Daniel Czerwonk

Using RIPE Atlas Measurement Results in Prometheus

Daniel Czerwonk
1

In this article I describe how I am using the atlas_exporter to export metrics based on RIPE Atlas results to Prometheus.


Introduction and Goals

I'm a big fan of Prometheus and time-series-based monitoring in general. While attending RIPE 74, I came up with the idea to use RIPE Atlas measurement results to improve my blackbox monitoring. The main goal was to monitor trends regarding latency, packet loss and hop counts. For example this gives me the opportunity to see impacts of changes after doing some traffic engineering. It's also helpful to see how latency changes over time and detect loss to avoid performance issues.

Since there was not an out-of-the-box solution for exporting measurement results to Prometheus, I decided to implement an exporter for the RIPE Atlas API in Go. Fortunately the Go bindings for the API were already made available by DNS-OARC which saved a lot of time.
 

What is atlas_exporter?

The atlas_exporter retrieves measurement results from the RIPE Atlas API and maps them to metrics. Prometheus can scrape these metrics periodically from the HTTP endpoint provided by the application. Numeric elements in Atlas measurement results are mapped to metrics. Other key attributes become labels. As of today atlas_exporter supports almost all measurement types of RIPE Atlas. Only wifi is not supported yet, because there were no obvious choices for metrics. Currently only the last measurement result is retrieved. For future releases a time span based solution is already planned.  

In my ASes I use Atlas metrics to monitor latency, packet loss and hop counts over time. An alerting based on these metrics is planned too. For example if a defined percentage of probes in a big eyeball AS can not reach my AS any more I want to be paged.

In the image below you can see a visualisation of ping and traceroute measurements in Grafana. In detail it shows the trend over one hour of latency and hop counts from 50 random probes targeting a router in one of my ASes. If there are more than one probe in the same AS the metrics of these probes are averaged.

  

Hopefully this project is useful for other people in our community too. Feedback will be much appreciated.

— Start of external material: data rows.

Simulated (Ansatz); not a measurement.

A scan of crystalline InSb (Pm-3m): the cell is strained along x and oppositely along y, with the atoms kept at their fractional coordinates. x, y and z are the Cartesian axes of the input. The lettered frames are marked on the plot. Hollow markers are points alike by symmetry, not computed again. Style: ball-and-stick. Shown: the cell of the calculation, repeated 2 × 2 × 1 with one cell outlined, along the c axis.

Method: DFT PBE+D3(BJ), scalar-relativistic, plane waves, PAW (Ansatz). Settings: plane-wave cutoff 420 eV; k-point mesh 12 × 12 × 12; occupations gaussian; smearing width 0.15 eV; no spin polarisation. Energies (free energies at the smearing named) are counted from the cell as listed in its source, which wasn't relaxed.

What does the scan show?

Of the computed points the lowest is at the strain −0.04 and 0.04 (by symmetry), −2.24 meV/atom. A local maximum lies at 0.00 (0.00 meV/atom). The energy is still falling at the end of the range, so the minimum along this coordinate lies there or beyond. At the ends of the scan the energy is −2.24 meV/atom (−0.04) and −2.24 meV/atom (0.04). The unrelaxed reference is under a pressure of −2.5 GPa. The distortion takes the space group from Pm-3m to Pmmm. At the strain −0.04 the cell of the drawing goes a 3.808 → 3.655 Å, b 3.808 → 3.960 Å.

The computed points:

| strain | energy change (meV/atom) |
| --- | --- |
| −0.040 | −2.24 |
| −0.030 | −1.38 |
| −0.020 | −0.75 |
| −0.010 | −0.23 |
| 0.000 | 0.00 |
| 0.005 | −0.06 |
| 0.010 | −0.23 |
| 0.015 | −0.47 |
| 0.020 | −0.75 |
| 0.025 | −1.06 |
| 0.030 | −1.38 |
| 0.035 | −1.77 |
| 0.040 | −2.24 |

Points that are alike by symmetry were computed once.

Below you can find the pointer to the source code for the atlas_exporter and some documentation on how to use the tool, including some example cases.

 

Source code and contribution

The source code for atlas_exporter is available on Github. I'm open for feature suggestions and pull requests. Please feel free to contribute.

 

AS-lookup and caching

Measurement data provided by the API does not contain AS information. For me it was important to get this information in a time efficient way. Based on the ID of the probe, atlas_exporter retrieves the AS number in a separate call per measurement result. These calls are performed in parallel. Of course it doesn't make sense to get this information during every scrape, so they are cached in memory for a defined time. There are two flags to configure the cache timers which can be set as start parameters.

Parameter Description Default
--cache.ttl Time before a probe lookup result expires and is removed from cache 1 hour
--cache.cleanup Interval for cleaning up expired cache lookup results 5 minutes

 

Filtering of invalid results

By default atlas_exporter ignores invalid measurement results. For example if the measurement shows IPv6 and a probe in the resultset is not compatible with IPv6, this probe is filtered out. This behavior can be changed by setting the filter.invalid-results flag to false when starting the program.

Running

From source code

Installation by go get requires Go Version 1.8:

go get -u github.com/czerwonk/atlas_exporter

After installation the atlas_exporter binary can be started from your GOPATH-bin directory

 

Using Docker

There is also a docker version available:

docker run -d -p 9400:9400 czerwonk/atlas_exporter

 

How to use the data

After starting atlas_exporter listens for connections on port 9400 by default. We can now scrape results from RIPE Atlas by using for example curl.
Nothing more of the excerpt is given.